1. ## find function

If a function f:R->R satisfies the inequalities f(x) <=x, f(x+y)<=f(x), for all real numbers x and y, show that f(x)=x.

2. Originally Posted by kamaksh_ice
If a function f:R->R satisfies the inequalities f(x) <=x, f(x+y)<=f(x), for all real numbers x and y, show that f(x)=x.
Why can't $\displaystyle f(x) = \frac{1}{3}x$? Seems to me that one works as well.

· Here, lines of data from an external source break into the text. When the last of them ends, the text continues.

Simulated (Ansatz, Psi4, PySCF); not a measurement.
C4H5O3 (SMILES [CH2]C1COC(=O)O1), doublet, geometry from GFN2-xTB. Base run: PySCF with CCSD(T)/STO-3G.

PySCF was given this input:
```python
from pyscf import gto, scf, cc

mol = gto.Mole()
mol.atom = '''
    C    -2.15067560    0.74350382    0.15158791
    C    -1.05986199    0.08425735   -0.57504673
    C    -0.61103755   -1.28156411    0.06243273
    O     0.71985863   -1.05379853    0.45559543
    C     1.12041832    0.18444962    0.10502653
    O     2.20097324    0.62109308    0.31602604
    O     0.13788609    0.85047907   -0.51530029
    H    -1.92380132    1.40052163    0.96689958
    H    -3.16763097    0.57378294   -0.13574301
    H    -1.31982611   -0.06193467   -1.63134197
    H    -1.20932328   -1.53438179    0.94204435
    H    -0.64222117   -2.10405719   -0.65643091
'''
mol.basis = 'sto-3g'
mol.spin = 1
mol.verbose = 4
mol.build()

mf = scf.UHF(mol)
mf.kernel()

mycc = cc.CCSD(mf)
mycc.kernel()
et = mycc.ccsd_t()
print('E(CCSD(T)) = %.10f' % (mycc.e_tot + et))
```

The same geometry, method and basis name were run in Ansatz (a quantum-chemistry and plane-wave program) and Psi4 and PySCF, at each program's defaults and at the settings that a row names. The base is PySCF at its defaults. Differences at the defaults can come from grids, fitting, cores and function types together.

Edit: Ah wait! That doesn't work for negative x, does it?

-Dan

3. Originally Posted by kamaksh_ice
If a function f:R->R satisfies the inequalities f(x) <=x, f(x+y)<=f(x), for all real numbers x and y, show that f(x)=x.
Wait a minute.

If $\displaystyle f(x) = x$ then $\displaystyle f(x + y) = x + y \not \leq x ~ \forall y$. So $\displaystyle f(x) = x$ isn't correct.

I'm beginning to think there is no such function because of the second condition. If I'm seeing this correctly it implies that $\displaystyle f(x)$ is an absolute maximum for the function for all x, which is a contradiction, unless we want to use the trivial $\displaystyle f(x) = \text{constant}$.

-Dan